Closed gcasamat closed 3 years ago
Sorry, issues are closed automatically when the PR is merged. average_partial_effect.R (continuous treatment) is a generalization of the average_treatment_effect.R (binary treatment), which as you see does not require that same variance estimation, but still requires more than one cluster, @swager may have a better explanation?
Thanks for your reply. What you said is clear to me: with the current implementation of grf, it is not possible to compute the average partial effect in a single cluster. However, it seems that such a computation (in the binary treatment case) is done in the accompanying code of the article https://arxiv.org/abs/1902.07409: school scores are computed by using formula (8) in the paper.
You mean an ATE with only one cluster is computed here? (Sorry, I am not able to find it)

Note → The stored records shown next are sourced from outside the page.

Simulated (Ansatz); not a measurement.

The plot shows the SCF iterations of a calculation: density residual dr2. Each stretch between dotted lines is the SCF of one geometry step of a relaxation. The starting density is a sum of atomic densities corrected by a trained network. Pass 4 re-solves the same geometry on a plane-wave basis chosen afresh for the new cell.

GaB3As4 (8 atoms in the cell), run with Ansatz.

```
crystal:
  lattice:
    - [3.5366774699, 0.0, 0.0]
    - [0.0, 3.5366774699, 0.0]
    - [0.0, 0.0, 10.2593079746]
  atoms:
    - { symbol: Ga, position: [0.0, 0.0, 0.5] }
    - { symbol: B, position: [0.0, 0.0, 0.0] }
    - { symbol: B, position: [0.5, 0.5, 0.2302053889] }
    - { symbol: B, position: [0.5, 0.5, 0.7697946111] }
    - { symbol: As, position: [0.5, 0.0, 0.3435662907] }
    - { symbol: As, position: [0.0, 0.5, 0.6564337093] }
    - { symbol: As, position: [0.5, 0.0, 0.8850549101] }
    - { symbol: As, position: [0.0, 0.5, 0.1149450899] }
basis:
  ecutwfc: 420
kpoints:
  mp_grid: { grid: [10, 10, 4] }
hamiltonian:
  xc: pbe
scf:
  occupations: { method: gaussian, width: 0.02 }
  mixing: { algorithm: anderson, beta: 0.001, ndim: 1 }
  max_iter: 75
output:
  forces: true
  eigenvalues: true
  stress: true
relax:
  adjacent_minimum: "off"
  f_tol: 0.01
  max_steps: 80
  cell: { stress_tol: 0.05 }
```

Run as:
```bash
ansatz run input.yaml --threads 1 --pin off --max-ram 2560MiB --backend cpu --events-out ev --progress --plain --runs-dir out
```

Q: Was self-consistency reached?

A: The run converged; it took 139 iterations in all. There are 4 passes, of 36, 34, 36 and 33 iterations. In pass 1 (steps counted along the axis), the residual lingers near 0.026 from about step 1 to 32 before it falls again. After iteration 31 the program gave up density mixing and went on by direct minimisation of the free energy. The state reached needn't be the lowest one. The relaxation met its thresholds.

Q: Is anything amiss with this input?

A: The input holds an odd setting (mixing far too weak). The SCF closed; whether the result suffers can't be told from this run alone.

The histogram drawn below (taken from script.R) could not be interpreted as the distribution of ATEs per school? pdf("school_hist.pdf") pardef = par(mar = c(5, 4, 4, 2) + 0.5, cex.lab=1.5, cex.axis=1.5, cex.main=1.5, cex.sub=1.5) hist(school.score, xlab = "School Treatment Effect Estimate", main = "") dev.off()
To summarize, my concern is about the way the variance of W given X is estimated in average_partial_effect.R. Currently it is: variance_forest <- regression_forest(subset.X.orig, (subset.W.orig - subset.W.hat)^2, clusters = subset.clusters, num.trees = num.trees.for.variance ) Why couldn't we have: variance_forest <- regression_forest(X.orig, (W.orig - W.hat)^2, clusters = clusters, num.trees = num.trees.for.variance ), knowing that W.hat itself is estimated on the whole sample (not on the subsetted data) ?
When estimating the ATE with clusters, we imagine a sampling model where we draw random clusters and so we need at least 2 clusters to get a variance estimate; see, e.g., (8) in https://arxiv.org/pdf/1902.07409.pdf where we divide by J - 1 to estimate variance, where J is the number of clusters. (The difference with the setting of the histogram you brought up is that, there, we just need point estimates without variance estimates, and so using data from just one cluster is OK.)
The point you make in your last comment is a good one -- we should provide the user more flexibility in how they get weights. Ideally, the function average_partial_effect
should take an optional argument debiasing.weights
(either of length n
or of the same length as subset
), and if this argument is non-null then we skip training the variance.forest
. @erikcs could you please create an issue for this?
So you do not report the average partial effect for a single cluster because it is not possible to compute variance estimates (even though point estimates can be calculated). Right? More generally, the implications of clustering data when using causal forests are not entirely clear to me. Having read the various threads on the topic, it seems to be an active area of research and I believe that more insights are yet to come. Many thanks for your answer!
Closing this issue as it seemed resolved, note that after version 1.2.0 the average_partial_effect
is removed and replaced by a new unified interface: #723
I have clustered data with a continuous treatment and I would like to compute the average partial effect at the cluster level. This is not possible with the current implementation of the grf software because "with clustering enabled you treat each cluster as a distinct unit, which here would be the same as asking for the average partial effect for a single observation" (see #628). I suggested in this previous issue modifying the computation of V.hat in the script average_partial_effect.R. Having received no reply to this suggestion, I presume this is not a valid way to proceed. However I would be very interested to understand why. More generally, do you have any suggestion on the way to calculate the per cluster average partial effect ?